Adaptive hashmap implementation
All credits to @pczarn who wrote https://github.com/rust-lang/rfcs/pull/1796 and https://github.com/contain-rs/hashmap2/pull/5
**Background**
Rust std lib hashmap puts a strong emphasis on security, we did some improvements in https://github.com/rust-lang/rust/pull/37470 but in some very specific cases and for non-default hashers it's still vulnerable (see #36481).
This is a simplified version of https://github.com/rust-lang/rfcs/pull/1796 proposal sans switching hashers on the fly and other things that require an RFC process and further decisions. I think this part has great potential by itself.
**Proposal**
This PR adds code checking for extra long probe and shifts lengths (see code comments and https://github.com/rust-lang/rfcs/pull/1796 for details), when those are encountered the hashmap will grow (even if the capacity limit is not reached yet) _greatly_ attenuating the degenerate performance case.

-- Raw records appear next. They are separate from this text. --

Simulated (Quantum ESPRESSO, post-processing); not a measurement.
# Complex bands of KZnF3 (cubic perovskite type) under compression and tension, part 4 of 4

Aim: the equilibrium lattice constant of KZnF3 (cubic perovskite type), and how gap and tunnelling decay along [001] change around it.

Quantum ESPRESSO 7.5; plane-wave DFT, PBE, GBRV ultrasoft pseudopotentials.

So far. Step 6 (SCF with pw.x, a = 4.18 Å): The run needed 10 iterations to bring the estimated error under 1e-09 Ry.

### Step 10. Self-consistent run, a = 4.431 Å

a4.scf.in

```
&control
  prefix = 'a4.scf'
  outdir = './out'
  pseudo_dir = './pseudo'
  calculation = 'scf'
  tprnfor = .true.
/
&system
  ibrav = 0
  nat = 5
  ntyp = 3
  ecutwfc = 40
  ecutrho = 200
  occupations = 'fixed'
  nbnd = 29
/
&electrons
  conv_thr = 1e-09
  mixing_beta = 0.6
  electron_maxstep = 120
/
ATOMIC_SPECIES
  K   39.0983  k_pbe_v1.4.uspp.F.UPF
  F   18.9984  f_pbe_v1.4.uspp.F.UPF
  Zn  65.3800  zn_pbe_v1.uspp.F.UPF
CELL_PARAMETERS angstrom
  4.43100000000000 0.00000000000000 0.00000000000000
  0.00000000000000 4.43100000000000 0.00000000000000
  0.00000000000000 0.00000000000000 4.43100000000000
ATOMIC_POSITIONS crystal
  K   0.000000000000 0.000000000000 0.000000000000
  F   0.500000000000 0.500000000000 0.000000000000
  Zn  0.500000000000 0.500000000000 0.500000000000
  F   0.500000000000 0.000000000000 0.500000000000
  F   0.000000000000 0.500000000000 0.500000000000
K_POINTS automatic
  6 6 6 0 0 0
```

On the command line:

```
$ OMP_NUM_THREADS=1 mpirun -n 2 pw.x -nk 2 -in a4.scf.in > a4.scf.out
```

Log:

We need a lower bound on the minimum occupancy that may trigger the early resize, otherwise in extreme cases it's possible to turn the CPU attack into a memory attack. The PR code puts that lower bound at half of the max occupancy (defined by ResizePolicy). This reduces the protection (it could potentially be exploited between 0-50% occupancy) but makes it completely safe.
**Drawbacks**
* May interact badly with poor hashers. Maps using those may not use the desired capacity.
* It adds 2-3 branches to the common insert path, luckily those are highly predictable and there's room to shave some in future patches.
* May complicate exposure of ResizePolicy in the future as the constants are a function of the fill factor.
**Example**
Example code that exploit the exposure of iteration order and weak hasher.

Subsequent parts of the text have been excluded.